He introduced "flirty-fishing" (in which women had sex with men in return for money and the men's conversion to the sect) using Christ's instructions to his disciples: "Follow me and I will make you fishers of men". Men were captioned in jokey cartoons as "fish", cult women over 16 became the "happy hookers for Jesus". One US report said the cult claimed 971,480 flirty-fishing "witness contacts" (attempted seductions) in 10 years, 222,280 "fish loved" (sexual encounters) and 105,706 "souls won" (financial contributions gained).
Sex was a major plank in the former cult's philosophy and the underlying reason the case was launched against The Family sect in Sydney and Melbourne. Children of God (CoG) material was found in sect houses, which in some minds contradicted The Family's assertion that it had broken away from the Children of God in 1978 in dissatisfaction with the leadership.
Surprisingly, at the sect's North Shore headquarters, Berg's photo remains respectfully centred on the lounge room mantelpiece, but only for its historical association, they say.
Three families of god-fearing Christians - six adults and 17 children - live in the main community, not far from the rising towers of Chatsworth Plaza in Chatswood.
Home-schoolers who admit to being "pretty open and positive about painless sex between consenting adults of the opposite sex", according to Joy, the sect is isolationist, non-smoking and wowserish. Believing the world is becoming more violent, wicked and dangerous, TV is restricted to SBS news and educational documentaries. Adult and child alike expect the return of Jesus Christ within the next 40 years, a core belief of this doomsday-in-our-lifetime sect, which claims 500 members in Australia and 12,000 worldwide.
Joy is a tall, ebullient Canadian-born nurse and flower power hippie of yore. Eight months' pregnant with her 10th child, she admits straight-in-the-eye to having been a "flirty-fisher" in her much-travelled youth.
"Yes, I flirty-fished as part of our religious outreach," she told me frankly as we sipped coffee around a glass-topped table in the immaculately maintained home. "We'd be excommunicated for it today ... We made mistakes in the past and many families were hurt by it. Look, we were single then and in the '70s people got tripped off on all that.
"But we were never child abusers. Never. I never saw any of this. I wouldn't still be around ..."
Paul, 44, a clean-cut and athletic fourth-generation member of the Salvation Army born in England, was raised in Brisbane and spent much of his early Family life in foreign climes. The couple are only remaining in Australia to see out the court saga and intend following sect members to overseas homes in Bosnia, Russia, or, most likely, India, where they once lived happily.
Paul admitted that the stigma of history, the legacy of the Children of God years, never went away. "We've had radical changes in our lives, yet 20 years later we're still branded with the same cult stereotype. Everything changes, but to some eyes, we never do."

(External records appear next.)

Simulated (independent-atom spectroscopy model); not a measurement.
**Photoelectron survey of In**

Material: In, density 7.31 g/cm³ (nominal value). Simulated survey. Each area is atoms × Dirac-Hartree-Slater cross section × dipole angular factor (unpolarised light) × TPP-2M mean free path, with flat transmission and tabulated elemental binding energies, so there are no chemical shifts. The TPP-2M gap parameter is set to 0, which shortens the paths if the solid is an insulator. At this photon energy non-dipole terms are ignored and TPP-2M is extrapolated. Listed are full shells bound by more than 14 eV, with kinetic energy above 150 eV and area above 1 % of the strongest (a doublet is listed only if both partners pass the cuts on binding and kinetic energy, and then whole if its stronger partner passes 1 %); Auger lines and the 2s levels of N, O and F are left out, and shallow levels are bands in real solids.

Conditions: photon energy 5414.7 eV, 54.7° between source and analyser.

His wife added: "We're trying so hard to get away from the past, but there are those who won't let us."
I'm reminded of our last meeting at the sect's former 10-bedroom home in Kellyville in 1993 on the first anniversary of the triumphant conclusion of the court case. The media were treated to a typical American-style religious song-fest performed by the sect's children (there were 87 then, 15 more having been born since the raid).
But on that day, on the footpath outside the 2.5-hectare grounds, placard-waving protesters greeted visitors. The demonstrators, describing themselves as disgruntled members of the Children of God, demanding their day in court, waved banners which read: "The Family Cult - Another Waco?" and "The Facts Vs The Lies - The Family Cult did not win the court case".
As a miffed Paul called Castle Hill police on that day, a woman demonstrator, demanding her day in court, told the Herald : "Like all destructive cults, the Children of God uses deceptive proselytising techniques. Smiling faces, obedient, beautiful children, colourful posters, wholesome music cassettes and videos ... all designed to convey an image of happy, dedicated Christians."
I asked Paul if, as he insisted, the past is just that, doesn't retaining the photo of Berg in pride of place on the mantelpiece give critics ammunition?
"He was the leader of The Family and we still regard him with a lot of respect. It was phenomenal how he got the community together," he replied.
"Some might say it's a little like adoring Hitler," I ventured.
"Some will never look beyond the sensational," Paul said.
"We say this man (Berg) was a great Christian leader who taught his followers how to follow Jesus ... as to sex, here you have a Christian group that takes a positive attitude towards it. But we are very discreet in anything we do because we're very concerned about the welfare of our children."
Reflecting on the raid and the aftermath, he said: "What DoCS didn't expect was to find such family cohesion. They thought we were monsters when they kicked in the doors and rushed in with perverted glee.
"They never ever apologised and their words still haunt us - 'each and every one of those 65 kids had been sexually abused and will continue to be'. They never said sorry once."
Could it happen again?
"We're still vulnerable and we're all still very concerned," Paul said. "A police bus parked outside on the highway recently. It had nothing to do with us, but everyone was worried. Oh, Oh, I thought, could this be another raid?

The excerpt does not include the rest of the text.